When the media gets the facts in a story wrong, it is a great disservice to the public. Once a false narrative gets into the minds of the public it is very difficult to reverse. It is especially frustrating when repeated attempts to correct relevant facts in a story are acknowledged but those elements continue to get reported and repeated.
The most recent local example is the story regarding campaign signs, Rose Herrera’s husband, a videotape, dueling charges and two separate press conferences. So, let us set the record straight on some of the most important misreported facts of the story.

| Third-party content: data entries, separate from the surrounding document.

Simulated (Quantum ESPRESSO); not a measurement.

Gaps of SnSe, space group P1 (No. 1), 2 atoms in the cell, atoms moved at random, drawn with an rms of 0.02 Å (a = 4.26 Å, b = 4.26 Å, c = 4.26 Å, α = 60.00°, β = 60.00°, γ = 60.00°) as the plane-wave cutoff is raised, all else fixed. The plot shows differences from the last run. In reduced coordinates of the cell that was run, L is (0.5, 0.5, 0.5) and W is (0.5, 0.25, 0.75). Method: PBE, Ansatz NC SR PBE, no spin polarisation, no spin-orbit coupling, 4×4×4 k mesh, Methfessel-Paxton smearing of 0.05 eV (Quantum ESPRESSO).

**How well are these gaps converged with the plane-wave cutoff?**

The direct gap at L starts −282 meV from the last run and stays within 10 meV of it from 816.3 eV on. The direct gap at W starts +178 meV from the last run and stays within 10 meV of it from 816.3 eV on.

First, nobody in the Jimmy Nguyen campaign or the candidate himself was involved in any part of the alleged sign thefts and assault. (Full disclosure: I work on Nguyen’s campaign.) Many in the press led with the narrative that this was part of a “bitter” fight between Nguyen and Herrera. It was not.
The people involved are Matt Wahlin, Herrera’s husband, and Dustin DeRollo, a political consultant for an independent expenditure committee that opposes Herrera, and, by extension, supports her opponent. The Nguyen campaign did not know of the stakeout “gotcha” moment, the video or any part of the incident until Tuesday, when the story broke.
Why is this a relevant fact? Because the Nguyen campaign has purposely avoided the malarkey that comes with “gotcha” politics. Even as meritless complaints come forward against him, Nguyen has made the decision not to retaliate. The independent committees do not reflect his views and he cannot be held responsible for what they do. The same is true for Ms. Herrera, and Nguyen does not hold her personally responsible for the untrue allegations leveled against him by those groups.
The law prevents coordination between campaign and independent expenditure committees, and the fact is Nguyen has no control or responsibility for the actions of PACs. It should be a relevant fact in the news story.
Some news organizations said he was “unavailable for comment” or “could not be reached for comment.” Horse manure. Jimmy was and is available to the media. Their calls are the first he returns. His comment would have been, “This has nothing whatsoever to do with my campaign.”
This “news event” detracts from the substantive debate between the two candidates. But it is news and when these events occur, the press has a responsibility to report them.
There were news organizations that accurately reported the facts, but many in the media ignored essential details. It is important to note the standard for the media is accuracy, not truth. One can quibble with a headline or some language in the copy. But if a story is accurate, I have no complaint.
Facts matter, and when the media gets it wrong, it has an adverse effect on the public. It is because of my tremendous respect for the profession of journalism and those who do it well, that I was compelled to opine on this matter.
I don’t always agree with what is written, but real journalism is essential to a free society. A fact recognized since our nation’s inception.
Rich Robinson is a political consultant in Silicon Valley.